OK, yes, but what’s this?

The globe-straddling retail colossus could now benefit from the conditions it has helped to create. Amazon is reportedly keen to snap up some of the sites vacated by Homebase which, unlike town-centre retailers, owns many of its properties.

If it owns most of its properties then why such troubles with landlords? But onto the explanation, after that oddity:

The future of Homebase is hanging in the balance as a group of powerful landlords considers legal action over an attempt to slash its rents by as much as 90%.

The DIY chain has asked creditors to approve a three-year turnaround plan that would see 42 stores closed and rents cut by between 25% and 90% on 70 others.

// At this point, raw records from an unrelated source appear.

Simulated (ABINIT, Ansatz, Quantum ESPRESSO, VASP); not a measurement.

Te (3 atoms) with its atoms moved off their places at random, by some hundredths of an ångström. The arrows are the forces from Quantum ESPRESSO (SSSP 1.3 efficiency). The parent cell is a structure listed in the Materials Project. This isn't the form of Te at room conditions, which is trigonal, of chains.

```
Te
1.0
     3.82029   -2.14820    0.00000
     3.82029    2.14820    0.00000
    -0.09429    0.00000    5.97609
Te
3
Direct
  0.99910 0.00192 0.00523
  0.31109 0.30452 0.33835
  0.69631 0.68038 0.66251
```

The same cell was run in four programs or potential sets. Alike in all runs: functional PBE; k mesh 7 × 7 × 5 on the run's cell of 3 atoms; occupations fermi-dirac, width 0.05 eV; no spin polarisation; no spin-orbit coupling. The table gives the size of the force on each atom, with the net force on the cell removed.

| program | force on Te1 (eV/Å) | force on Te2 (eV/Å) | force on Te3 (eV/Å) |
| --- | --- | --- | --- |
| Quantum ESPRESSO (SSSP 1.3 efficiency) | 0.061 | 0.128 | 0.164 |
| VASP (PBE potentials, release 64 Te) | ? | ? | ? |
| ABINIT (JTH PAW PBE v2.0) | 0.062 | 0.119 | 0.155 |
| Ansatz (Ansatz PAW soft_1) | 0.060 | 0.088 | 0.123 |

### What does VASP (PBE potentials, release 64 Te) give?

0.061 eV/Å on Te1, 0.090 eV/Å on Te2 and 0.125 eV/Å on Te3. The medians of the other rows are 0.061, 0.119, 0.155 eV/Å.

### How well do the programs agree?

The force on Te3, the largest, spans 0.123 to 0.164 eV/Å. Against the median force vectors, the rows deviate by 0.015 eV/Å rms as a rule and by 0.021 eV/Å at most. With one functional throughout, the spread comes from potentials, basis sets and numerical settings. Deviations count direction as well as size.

Well, OK, we can see why landlords might not be best pleased with this. But why this entire formal arrangement of a CVA? Why not just point out economic reality to said landlords and make an agreement? That economic reality being obvious enough. Online sales are now some 16% or so of retail spending. There’s some 15% or so of commercial retail property empty. There’s an obvious enough connection between these two simple facts. Add in Ricardo on Rent and the solution is obvious. Landlords gain all of the position value of land as ever more marginal property gets used. As the process goes into reverse, as it is, they’re also the first people who should be losing income.

So, why isn’t it happening? A quirk of British property contracts. It’s not the law or anything, this is just how it has been done for decades. Upwards only rent reviews. Every so often everyone gets together to discuss what the rent should be for the next period of the contract or lease. Say, on a 25 years lease, there might be rent reviews every 3 or 5 years. Those details aren’t the important bit. What is is that in near all British leases that review can only bump the rent up. They expressly state that whatever has happened to the local property market the rent will never go down.

That’s a bit of a problem when we’ve a structural change like online shopping pushing down the value of all commercial property in the land now, isn’t it? Which is why the CVA. It’s the only method, short of outright bankruptcy, which will force those landlords to the table in order to discuss rent reductions. And thus the use of them rising as online keeps eating into retail spending.

Shrug, as online takes bricks and mortar spending then commercial property prices and rents should fall. They will, too, because that’s how markets work, markets will clear and prices will change. How difficult it all is can vary dependent upon market structure, but it will and is going to happen. Those upward only rent reviews? Well, if all insist upon them then CVAs will be used. Landlords can lower rents by agreement, can very grumpily agree in a CVA or have them forced upon them by business bankruptcy. But rents are going to get lower, we know that.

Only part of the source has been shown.